You know that weak-in-the-knees, bugs-in-your-stomach feeling you get when you’ve been truly surprised?
Well, multiply that by Oprah-level shock and awe and you might know how we feel about our new Diplodocus, Sleeping Beauty.
This visiting specimen — on loan from New York’s Dinosauria International — was uncovered about five years ago in Tensleep, Wy., and excavated with the help of our own Associate Curator of Paleontology, David Temple. She was nicknamed in the field for her position in the rock.
Like the other interactive, progressive mounts in our new Hall of Paleontology, Sleeping Beauty was mounted in a life-like pose, reared up on her hind legs with her long neck soaring to the ceiling. In life, Diplodoci would have reared up like this to reach high food or defend themselves, rather than craning their necks as depicted in more traditional poses.
Designed as natural tripods, Diplodocus’ center of gravity was significantly toward the rear, and its mount design is meant to provide a focal point for the paleo hall. She is, as Dr. Robert T. Bakker puts it “the tentpole of the Jurassic Period.”
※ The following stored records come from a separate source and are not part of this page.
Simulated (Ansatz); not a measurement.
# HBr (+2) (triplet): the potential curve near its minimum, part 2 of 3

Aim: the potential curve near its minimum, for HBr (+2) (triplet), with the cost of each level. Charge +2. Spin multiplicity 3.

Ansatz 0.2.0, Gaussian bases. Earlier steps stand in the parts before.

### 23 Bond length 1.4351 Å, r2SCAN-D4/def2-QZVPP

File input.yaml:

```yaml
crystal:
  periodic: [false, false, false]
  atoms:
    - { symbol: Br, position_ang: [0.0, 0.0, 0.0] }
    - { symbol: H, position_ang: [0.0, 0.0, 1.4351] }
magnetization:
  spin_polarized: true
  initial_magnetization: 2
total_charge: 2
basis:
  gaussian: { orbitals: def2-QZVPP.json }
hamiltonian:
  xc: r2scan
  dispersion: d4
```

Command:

If Sleeping Beauty looks familiar, it might be because our other Diplodocus, Dipsy, resides in the old paleo hall. Sleeping Beauty is an even more complete specimen — she’s almost all-bone, and contains preserved parts that have never before been seen in a Diplodocus specimen.
Watch a time-lapse video of Sleeping Beauty’s installation below:
Our new Hall of Paleontology opens to members May 25 and to the public June 2.